>Per Capita Act of 1983 violated

   By Duran Bobb
   Warm Springs Correspondent
   Warm Springs Tribal Council Vice Chairman Ron Suppah was among three tribal leaders who testified before Congress earlier this month, charging that a plan to tax per capita payments through accounts held in trust by the Department of the Interior would violate federal law.
   Tribal leaders say the Per Capita Act of 1983 declares that these types of funds are not to be considered income or resources, and cannot be taxed. By the end of the hearing, at least one IRS representative was convinced. However, tribes believe the department will continue with their plan.
   A letter received by the Warm Springs tribes from the Oregon Internal Revenue Service in April requested information on each tribal member who received per capita payments. The tribes refused and requested a hearing with IRS representatives. That request was denied because it was an active case.
   The Yakama Nation also received a similar letter.
   Tribal leaders met with representatives of the Affiliated Tribes of Northwest Indians, and have asked the organization to request a hearing with the IRS on behalf of the Northwest tribes.
   At the hearing earlier this month, U.S. Rep. Ben Lujan demonstrated screen shots showing that, between November 2011 and April 2012, language had been removed on the tribal tax issue which protected tribal citizens from such taxation. Christy Jacobs, director of the Office of Indian Tribal Governments at the IRS, said she was not aware of the changes.
   Rep. Don Young (R-Alaska), questioned where the idea came from and added that he was willing to issue a subpoena to find out the truth.
   The IRS appears to have backed off for now. "But we're still curious as to where all this came from and why it came about in the first place," said Luke Miller, a spokesman for Don Young.
   "A lot of times we view Tribal Council travel as unnecessary," Warm Springs tribal member Sandra Danzuka said. "But in this case, the trip was needed in order to protect our membership."
   Tribal per capita payments are generated on the Warm Springs Reservation through the various tribal enterprises such as Kah-Nee-Ta, Warm Spring Forest Products Industries, and Warm Springs Power Enterprise profits. They are issued monthly. Because these funds must be held in trust by the DOI, per capita checks are issued on U.S. Treasury checks.
   Saturday mill fire
   Just before 7 p.m. last Saturday, emergency personnel responded to the report of a fire at WSFPI.
   Within 15 minutes, the responding fire crew deemed the blaze to be self-contained, surrounded by parking lot on all sides.

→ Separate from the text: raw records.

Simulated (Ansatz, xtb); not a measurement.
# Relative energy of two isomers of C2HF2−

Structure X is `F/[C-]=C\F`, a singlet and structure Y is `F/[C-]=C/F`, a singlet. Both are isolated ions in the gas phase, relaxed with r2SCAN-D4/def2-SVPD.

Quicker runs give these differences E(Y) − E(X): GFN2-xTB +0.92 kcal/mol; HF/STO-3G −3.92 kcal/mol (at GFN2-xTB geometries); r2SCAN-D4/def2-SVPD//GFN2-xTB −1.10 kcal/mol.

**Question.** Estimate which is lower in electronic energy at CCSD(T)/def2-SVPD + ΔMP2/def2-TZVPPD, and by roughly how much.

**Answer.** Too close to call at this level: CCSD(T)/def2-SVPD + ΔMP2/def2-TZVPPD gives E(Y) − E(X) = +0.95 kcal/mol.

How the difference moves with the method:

   The fire burned at the scrap wood pile near the mill. On occasion, dry weather and high temperatures can start the pile burning. Because there is direct access to a water line nearby, the fire was monitored by fire crews, and eventually extinguished by mill personnel.
   At the same time, there was a report of a spot fire across the river in Mecca. However, police were unable to find any signs of a fire in that area while investigating.